# Vacuum Air Balloon

1. Dec 11, 2008

"Vacuum" Air Balloon

I have bounced around various sites and forums but I wanted to get a feel from some of those that may actually know. I have a theory on how this could work but basically wanted to get some opinions.

My theory is not new but has a few added components. A geodesic sphere could be made that is say 1000ft in diameter. At that size it could be lifted or severely weight reduced with warmer air for displacement. Rigid Zepphlins have been build to incredible sizes. That is with aluminum I feel that weight could be more adventageous with composite materials (Carbon, M5...).

At this point if a rigid ship such as this pulled a tiny pressure differential towards a vacuum within the ship it would become bouyant. Due to the combination of temperature and pressure differential. This would seem to have a few applications one of which would be the interior of the sphere would be habitable.

It would also allow a "vacuum" balloon to be built without the use of the notorious unobtainum.

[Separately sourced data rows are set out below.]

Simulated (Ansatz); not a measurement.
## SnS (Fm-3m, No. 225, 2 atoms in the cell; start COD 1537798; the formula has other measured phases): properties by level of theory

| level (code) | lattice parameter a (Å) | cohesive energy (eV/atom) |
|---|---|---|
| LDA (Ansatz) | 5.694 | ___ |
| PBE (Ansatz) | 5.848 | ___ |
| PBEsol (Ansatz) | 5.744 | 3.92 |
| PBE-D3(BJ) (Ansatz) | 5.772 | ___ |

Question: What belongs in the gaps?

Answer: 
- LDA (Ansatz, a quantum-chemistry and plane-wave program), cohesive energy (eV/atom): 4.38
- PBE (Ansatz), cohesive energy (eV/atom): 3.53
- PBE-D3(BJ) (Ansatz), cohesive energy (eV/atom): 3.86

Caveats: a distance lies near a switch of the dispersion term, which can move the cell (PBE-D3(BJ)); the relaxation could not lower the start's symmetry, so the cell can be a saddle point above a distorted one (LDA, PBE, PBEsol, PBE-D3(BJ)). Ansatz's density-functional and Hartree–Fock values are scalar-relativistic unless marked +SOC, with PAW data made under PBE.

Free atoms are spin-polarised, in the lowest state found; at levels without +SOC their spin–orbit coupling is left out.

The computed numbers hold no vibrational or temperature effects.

If someone could explain to me where I am mistaken, I would love to hear from them.

2. Dec 11, 2008

### Integral

Staff Emeritus
Re: "vacuum" Air Balloon

Back in the '70s a lot of people thought that geodesic domes would make cool houses. Unfortunately they failed here in the PNW because of the inability to seal all of those edges against our winter rains. I would bet that you would run into similar difficulties in preventing leaks while attempting to hold a vacuum. What looks good on paper often proves impossible in the real world.

3. Dec 11, 2008

### mgb_phys

Re: "Vacuum" Air Balloon

With a vacuum inside the air pressure outside is about 10 tons/m^2.
All you have to do is build a balloon that can survive this sort of force without having to make the walls out of inch thick metal.

4. Dec 11, 2008

Re: "Vacuum" Air Balloon

Perhaps you did not read my whole post. I am not referring to a full vacuum which is always the first number I see against this idea. I am stating a small pressure differential. Perhaps between 0.5-1.0 psi.

Oh before you run the numbers I am already aware that is between 72-144 lbs/sqft

5. Dec 11, 2008

Re: "Vacuum" Air Balloon

Integral,
I do apreciate your reply, it is valid. That would be a real concern but perhaps not one that is completely impossible to overcome.

6. Dec 11, 2008

### mgb_phys

Re: "Vacuum" Air Balloon

Even if the pressure inside was 99% of atmosphere a 1m^3 would only have 120g (4ounces) of lift but would have to support 100kg (eg a quaterback) on each face.

As you get larger it becomes easier - the volume of gas and so the lift increases with the size cubed but the area and so the weight of the envelope increases as the square. But then you have the problem of makign a large surface rigid enough.

7. Dec 11, 2008

### Mech_Engineer

Re: "Vacuum" Air Balloon

I suspect you'll find that it's pretty much impossible to make a structure that can hold up to a small negative differetial pressure while still being light enough to float itself and some extra weight for payload.

A 1psi difference doesn't seem like much, but when you start trying to run the numbers, designing a structure that can enclose a volume large enough to float its own weight and a payload without buckling is impossible with the current materials available... You also kill yourself by using a small pressure difference, because that means a much larger volume has to be enclosed (and hence a much larger surface area), making it much more difficult to design a rigid structure that can contain it.